Ancient Filipino writing systems that aren’t Baybayin

Baybayin is just one of at least 16 different writing systems that were used in pre-colonial Philippines. Illustration by ELLE BATTUNG via cnnphilippines

By Chang Casal/CNNPhilippines.com – When a House committee approved the “National Writing System Act”, which seeks to declare Baybayin as the country’s national writing system and aims to put the script to use in street signs, public facilities, government halls, publications, and even food labels, many linguists, historians, and even average Filipinos got upset, to say the least. Baybayin has enjoyed a resurgence over the past few years, with many Filipinos taking an interest in learning the script as a means of tracing one’s roots and connecting with one’s culture.

According to Leo Emmanuel Castro of Sanghabi, an NGO which conducts research and workshops on Filipino culture, most of the people who took an interest in Baybayin in the early days of its resurgence some five to 10 years ago were Fil-Ams. “Kasi ito ‘yung mga tao who grew up in an American society and their parents did not teach them the culture of their parents. So nagkaroon ng tension between their identities,” he says. “They began looking for their roots.”

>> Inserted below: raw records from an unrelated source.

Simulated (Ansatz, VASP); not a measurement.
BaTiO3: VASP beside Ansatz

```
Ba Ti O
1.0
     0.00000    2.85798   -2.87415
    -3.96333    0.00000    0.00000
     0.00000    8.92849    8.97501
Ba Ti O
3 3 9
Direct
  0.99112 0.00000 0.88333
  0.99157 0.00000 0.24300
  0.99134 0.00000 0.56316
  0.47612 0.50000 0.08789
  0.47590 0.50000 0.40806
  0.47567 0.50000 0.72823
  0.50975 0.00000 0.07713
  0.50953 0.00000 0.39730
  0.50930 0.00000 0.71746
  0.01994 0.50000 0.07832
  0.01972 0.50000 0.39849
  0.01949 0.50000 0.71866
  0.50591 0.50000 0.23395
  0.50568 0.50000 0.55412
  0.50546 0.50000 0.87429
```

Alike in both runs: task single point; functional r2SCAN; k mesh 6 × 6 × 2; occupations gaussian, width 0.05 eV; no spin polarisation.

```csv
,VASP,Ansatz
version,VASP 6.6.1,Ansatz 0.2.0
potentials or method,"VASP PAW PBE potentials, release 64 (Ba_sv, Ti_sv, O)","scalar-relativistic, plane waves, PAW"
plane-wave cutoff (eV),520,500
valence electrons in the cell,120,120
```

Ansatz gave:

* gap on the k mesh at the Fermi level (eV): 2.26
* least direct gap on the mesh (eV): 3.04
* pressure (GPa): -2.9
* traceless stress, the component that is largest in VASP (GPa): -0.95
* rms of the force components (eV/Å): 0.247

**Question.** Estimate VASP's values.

Castro says another catalyst for the renewed interest in the ancient script was the boom of arts and crafts and calligraphy in the country. As Filipino calligraphers wanted to hone their skills, they sought out a writing system they could identify with instead of practicing in Japanese or Korean, which they could not understand. Fast forward to today and Baybayin can be found on T-shirts, jewelry, and even on tattoos.